I've wondered the exact opposite: why do we tax corporations at all? If we taxed only the profits made by the owners (stock holders) on dividends, stock sales and on the incomes of the employees wouldn't that make more sense.
 
I don't understand why capital gains (to stock holders) are taxed at such a low rate, isn't that income, too? It is a shame that work is taxed at a higher rate than getting money from someone else's work.
#7461 of 16657
Re: UAW topic [imidazol97] by yankabilly
Jan 12, 2009 (7:54 am)
Reply

Replying to: imidazol97 (Jan 12, 2009 4:48 am)

Those were not UAW people they were NON-UAW blaming them for looseing there job Don't forget in a NON-union shop they can let you go at any time. That 2-week notice went out years ago by lobbiest of the NON-union companies. So when you get laid off do to economic hard times in a NON-union shop you must go down town and file for unemployment and defend for you're self and make little over $500.00 per week. In a UNION shop the Union and EMPLOYER work together to set up the unemployment and work shops to find you another JOB and pay you the $500.00 plus sub-pay for a few months to help you along untill you find another job when you're sub-pay runs out then you are paid just the $500.00
#7462 of 16657
Re: Many posts ago [dallasdude1] by steve_ HOST
Jan 12, 2009 (7:59 am)
Reply

Replying to: dallasdude1 (Jan 11, 2009 8:54 pm)

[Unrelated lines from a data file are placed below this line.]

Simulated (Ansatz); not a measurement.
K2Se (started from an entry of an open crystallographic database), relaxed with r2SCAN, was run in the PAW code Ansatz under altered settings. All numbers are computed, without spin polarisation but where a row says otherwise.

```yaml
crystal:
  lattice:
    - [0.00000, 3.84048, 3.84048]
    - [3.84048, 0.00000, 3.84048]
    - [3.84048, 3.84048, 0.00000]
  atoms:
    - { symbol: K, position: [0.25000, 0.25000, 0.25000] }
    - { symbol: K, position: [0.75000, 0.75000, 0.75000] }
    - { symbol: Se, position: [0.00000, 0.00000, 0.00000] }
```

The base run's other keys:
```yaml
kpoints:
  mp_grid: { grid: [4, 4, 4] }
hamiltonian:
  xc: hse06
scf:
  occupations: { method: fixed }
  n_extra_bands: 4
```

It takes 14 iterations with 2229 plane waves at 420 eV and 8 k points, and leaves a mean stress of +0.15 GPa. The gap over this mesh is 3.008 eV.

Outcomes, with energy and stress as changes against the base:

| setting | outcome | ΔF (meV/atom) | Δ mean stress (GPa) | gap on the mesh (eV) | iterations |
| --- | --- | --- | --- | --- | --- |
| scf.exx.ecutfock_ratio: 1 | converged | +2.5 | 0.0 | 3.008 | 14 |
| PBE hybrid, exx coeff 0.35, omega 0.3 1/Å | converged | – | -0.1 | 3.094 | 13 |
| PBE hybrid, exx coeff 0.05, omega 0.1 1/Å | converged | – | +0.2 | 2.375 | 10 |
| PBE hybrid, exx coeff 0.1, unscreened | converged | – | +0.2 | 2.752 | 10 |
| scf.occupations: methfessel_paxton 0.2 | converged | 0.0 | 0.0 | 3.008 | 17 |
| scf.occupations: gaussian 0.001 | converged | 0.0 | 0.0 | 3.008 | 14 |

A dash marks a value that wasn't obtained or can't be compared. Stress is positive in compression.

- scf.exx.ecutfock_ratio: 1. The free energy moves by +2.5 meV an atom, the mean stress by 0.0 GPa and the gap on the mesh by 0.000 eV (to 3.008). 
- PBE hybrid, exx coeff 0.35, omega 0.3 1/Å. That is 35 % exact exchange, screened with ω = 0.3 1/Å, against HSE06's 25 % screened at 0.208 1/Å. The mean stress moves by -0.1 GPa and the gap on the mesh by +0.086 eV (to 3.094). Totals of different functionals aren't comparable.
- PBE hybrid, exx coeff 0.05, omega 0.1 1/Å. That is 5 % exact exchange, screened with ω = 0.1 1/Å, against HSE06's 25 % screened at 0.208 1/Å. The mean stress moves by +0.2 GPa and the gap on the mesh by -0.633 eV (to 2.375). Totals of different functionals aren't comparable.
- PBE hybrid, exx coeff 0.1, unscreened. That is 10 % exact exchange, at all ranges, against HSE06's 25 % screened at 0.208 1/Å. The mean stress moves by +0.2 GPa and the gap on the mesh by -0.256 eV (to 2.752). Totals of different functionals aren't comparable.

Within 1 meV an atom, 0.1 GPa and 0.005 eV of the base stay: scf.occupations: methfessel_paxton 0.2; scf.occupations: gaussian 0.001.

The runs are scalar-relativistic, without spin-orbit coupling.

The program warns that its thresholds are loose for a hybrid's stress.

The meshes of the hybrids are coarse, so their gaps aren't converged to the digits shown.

Just in case anyone overlooks what Senator Eastland largely left unsaid, but was well understood at the time, was that the AFL-CIO (and the UAW) was racially integrated, or at least the locals in the North were. And that's why he made the comment about calling out the National Guard if all those people who left the Deep South to make a decent living in Michigan decided to return home after having a taste of union wages and job protection.